30 Mar 2021 11:35 PM - last edited on 31 Aug 2022 03:30 AM by MaciejNeumann
Which failure rate metric your are usually using on your dashboards regarding service monitoring?
In our case it starts to be quite a annoyance trying to figure out some actually usable metric since the results our users are getting varies way too much by the view or metric they are utilizing.
My current understanding is also that none of these failure rate metrics we can use on our custom dashboards would also "respect" the exclude rules we have made on the service level?
Lets take the Failure Rate any Errors as example. So we can see on our dashboard that there has been short spike on the failure rate.
But when our users are trying to drill down to dig down further to analyze what has happened.
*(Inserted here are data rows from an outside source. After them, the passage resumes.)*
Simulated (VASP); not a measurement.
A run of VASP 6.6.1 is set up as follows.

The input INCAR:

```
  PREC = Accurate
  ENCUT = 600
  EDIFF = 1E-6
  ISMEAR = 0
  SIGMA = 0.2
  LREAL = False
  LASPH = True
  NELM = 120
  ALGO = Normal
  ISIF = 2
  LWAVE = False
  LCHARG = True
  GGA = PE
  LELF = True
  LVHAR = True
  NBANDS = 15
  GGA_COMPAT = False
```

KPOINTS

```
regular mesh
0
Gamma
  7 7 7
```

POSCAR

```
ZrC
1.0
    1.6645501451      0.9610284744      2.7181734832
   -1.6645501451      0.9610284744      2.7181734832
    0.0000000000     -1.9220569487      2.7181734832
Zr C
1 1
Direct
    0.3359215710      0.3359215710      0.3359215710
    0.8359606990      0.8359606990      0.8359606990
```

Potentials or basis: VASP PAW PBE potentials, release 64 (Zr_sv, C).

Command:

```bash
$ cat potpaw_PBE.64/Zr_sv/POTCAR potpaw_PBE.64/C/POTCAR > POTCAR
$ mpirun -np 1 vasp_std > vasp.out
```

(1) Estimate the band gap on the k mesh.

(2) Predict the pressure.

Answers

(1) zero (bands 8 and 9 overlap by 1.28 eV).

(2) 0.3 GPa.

They end up on the Multidimensional analysis view which shows zero as Failure rate.
The support pointed out that the Failed request count as seen by caller would show the failed calls on the multidimensional view which id did but this starts to be quite a challenge that every user would always need to know that in this case we need to change that or this to reveal the calls.
The support pointed out that the Failed request count as seen by caller would show the failed calls on the multidimensional view which it actually seems to do so on this case it's more or less which metric to use on our dashboards graphs so that the drilldown would be easy task for our users
And on this case it was even more problematic when users did the drilldown to actual purepaths which did not have any exceptions or failed calls...But after some digging I found that some of the purepaths had some "internal" exceptions and these was actually counted as failed calls on our custom dashboard (even tho, none of the filter picked these up as failed calls).
You reached the right location to see the exceptions/errors.
From this point onwards, you can create calculated service metrics for the required/important exceptions/errors to plot the chart and use them for alerting purposes as well.
I suppose that the situation is still so illogical that there is no Failure Rate metric which we could utilize on our custom dashboards which would actually utilize the same metric which we actually see on the service level itself?
In my opinion it's starts to quite unnecessary work if we first try to exclude every unnecessary or false positive event from the service level and then we still would need to create some "own" calculated failure rate which would fit on our needs.
These failure rate metrics is something which causes quite a annoyance and actually are eating quite a lot of my time when I need to go this trough again and again with teams that why they see rate X in this view, rate X on this and rate X on service level.
You are right but at some point, you will have to have this approach as per my experience.
The generic approach is to get the server-side and client-side error with the Dimensions to split by.
Yep, it seems that I really need to consider this road since the default failure rate metrics which we can utilize on the custom dashboards are more or less problematic. This solution of course have some limitation since I would need decide beforehand what are the required/important limitations which I should include on the calculated metrics.
We also have quite a big environment so I have already had some challenges since the calculated metric can be tied up only to 100 entities and I have certain exception messages which I need to monitor whole system wide on every instance.
Since we don't currently the log monitoring purchased this makes certain definitions quite painful since we basically would need to split the entities to groups where the maximum amount of entities is 100 and create multiple calculated metrics from the same thing.
Have you tried charting the failure rate for server side errors, instead of any errors? That approach works at least for me, when doing similar reports.
Moi @kalle_lahtinen 🙂
I would say that in certain cases it work better but then we would lost the 4xx series failures or we would need to use it as separate metric.
We also have quite a challenge with the server side error metric also since the metric which we an use on dashboards does not exclude the errors we have defined on the service level.
We are utilizing quite widely REST interfaces and the HTTP 500 answer is quite widely utilized as an generic error response so therefore it's quite complicated for us that the metrics we have on dashboards actually do not respect those exclude rules.
I can live this one but it's quite a hard to try to explain this for every user that why you see error rate X on your dashboards and error rate zero on the service level and which kind of tricks you need to make to actually filter out the request which are counted as failed on your case.
Ok, gotcha. Your use case is then a bit more complicated, typically for me it's enough to tune the error detection based on exceptions, and the server side errors graph does at least respect those. Is it so that you've defined some 5xx responses as client side failures, instead of server side? Or even fully excluded them from error reporting..? Since the error graphs do take into account the exception-specific congifs, I would assume it also does that for configs related to the HTTP codes - or else it's a bug? Overall it sounds like Babar's suggestion of splitting the graph client vs. server side should do the trick.